ROSE: Reduced Overhead Stereo Event-Intensity Depth Estimation
We propose an extremely efficient learning-based approach for unprecedented real-time depth estimation with event and intensity data.
摘要
评审与讨论
This paper tackles the problem of depth estimation using stereo event camera. It proposes a novel event representation based on a study of the probabilistic characteristics of the events. Furthermore, the widely known Integrate-and-Fire (LIF) spiking neuron model is used to encode the temporal information, and consequently, a computationally efficient representation network is presented. By combining a reduced-size stereo matching network (e.g. AANet) and also considering preserving spatial information through skip connections, the results obtained are comparable to those of SoTA pipelines while showing its notable superiority in computational efficiency.
优点
-
The main contribution of this paper is the proposed event representation, which considers a balanced splitting of event stream and also leverages a spiking neuron-based model for encoding temporal information. Together with the specific efforts on further network elements, real-time performance is achieved with comparable accuracy than SoTA solutions.
-
The paper is relatively easy to follow. Most of the claimed contributions are justified by comprehensive experiments.

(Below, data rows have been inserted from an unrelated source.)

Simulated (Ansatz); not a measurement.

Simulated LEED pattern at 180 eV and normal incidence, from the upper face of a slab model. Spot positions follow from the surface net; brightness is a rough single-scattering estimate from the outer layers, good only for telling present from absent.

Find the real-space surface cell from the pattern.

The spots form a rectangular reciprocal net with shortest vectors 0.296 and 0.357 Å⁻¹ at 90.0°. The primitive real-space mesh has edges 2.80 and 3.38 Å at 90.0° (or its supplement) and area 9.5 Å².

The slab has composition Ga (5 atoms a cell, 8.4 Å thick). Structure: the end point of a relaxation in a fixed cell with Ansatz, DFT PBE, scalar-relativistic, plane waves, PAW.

The authors put significant efforts into optimizing the model for efficiency and achieving higher FPS by reducing model size and utilizing a more efficient representation network. Their analysis of energy and computational efficiency is thorough and comprehensive.
缺点
-
One theoretical flaw of this paper is regarding the so called “optimally splitting of event stream”. Although it is endorsed via establishing an intuitive correlation between the probabilistic characteristics of event data and intensity images, it is still a heuristic setup that tries to preserve the event density to some extent. In fact, it is a GLOBAL threshold that cannot handle the various local dynamics of event activity [A] caused by different parallaxes (e.g., events stimulated by far and close structures when the camera undergoes pure translation). A more reasonable design is an adaptive splitting scheme that considers local dynamics of event activity.
-
The proposed LIF model for encoding temporal information seems novel to me, and its advancement compared to other alternatives (e.g., LeakyReLu) is shown in the ablation study. However, readers may be curious about, from a theoretical perspective, the reason that LIF is used rather than other spiking neuron models. More theoretical analyses are needed.
-
Some clarifications (details) are needed. For example, the definition of “standard deviations” and “event densities” for each event grouping are better to be detailed in Sec. 3.1 with more theoretical analyses (see next). The event stream pre-processing stage is the only difference to the existing SE-CFF and EI-Stereo pipelines, where "optimally splitting the event stream" is presented as a key contribution of the paper. However, Section 3.1 offers empirical observations, lacking theoretical support or analysis. The rationale behind selecting a delta_t that achieves the closest standard deviation between event groupings and RGB images is unclear. There is no concrete ablation study on this point.
Reference [A] U. M. Nunes, R. Benosman, and S.-H. Ieng, “Adaptive global decay process for event cameras,” in IEEE Conf. Comput. Vis. Pattern Recog. (CVPR), 2023, pp. 9771–9780.
问题
The “skip connections” applied in Sec. 3.4 is not clear in the event domain; In line 318-320, how many event groups are passed to the representation network? Does each group return a unique representation, or N groups lead to only one representation ?
Please also respond to or comment on each of the weaknesses mentioned above.
Typo: Line 215, a comma should be used after “LIF neuron model”.
This paper introduces a real-time framework for efficient depth estimation based on events and intensity images. The proposed method incorporates lightweight event representation and optimizes stereo-matching to reduce model size and computational load without compromising accuracy.
优点
- The visualization results show that the spiking neuron-based event representation proposed in this paper can effectively avoid blur in the long stack while preserving the structural data from the event data information, which is useful for estimating scene depth based on events.
- The proposed network optimization strategy effectively reduces the complexity of the network, and the experimental results show that the proposed algorithm can achieve real-time depth estimation.
缺点
- The authors conclude that the spiking neuron-based event representation proposed in this paper is one of the core contributions of this paper. The advantages of this representation over long stack and short stack representation on DSEC and MVSEC datasets are verified by experiments. However, the paper does not seem to introduce the implementation details and theoretical basis of this event representation in detail, that is, why this event representation can realize both blur-free and structure information extraction? If only two convolutional layers are used or existing Leaky integration-and-fire (LIF) spiking neurons are introduced, the contribution of this event representation is weak.
- The algorithms compared in this paper were mainly published in 2022, and it is suggested to increase the performance comparison with the latest algorithms, such as "Temporal Event Stereo via Joint Learning with Stereoscopic Flow" published in ECCV2024. The code of the revised paper has been made public.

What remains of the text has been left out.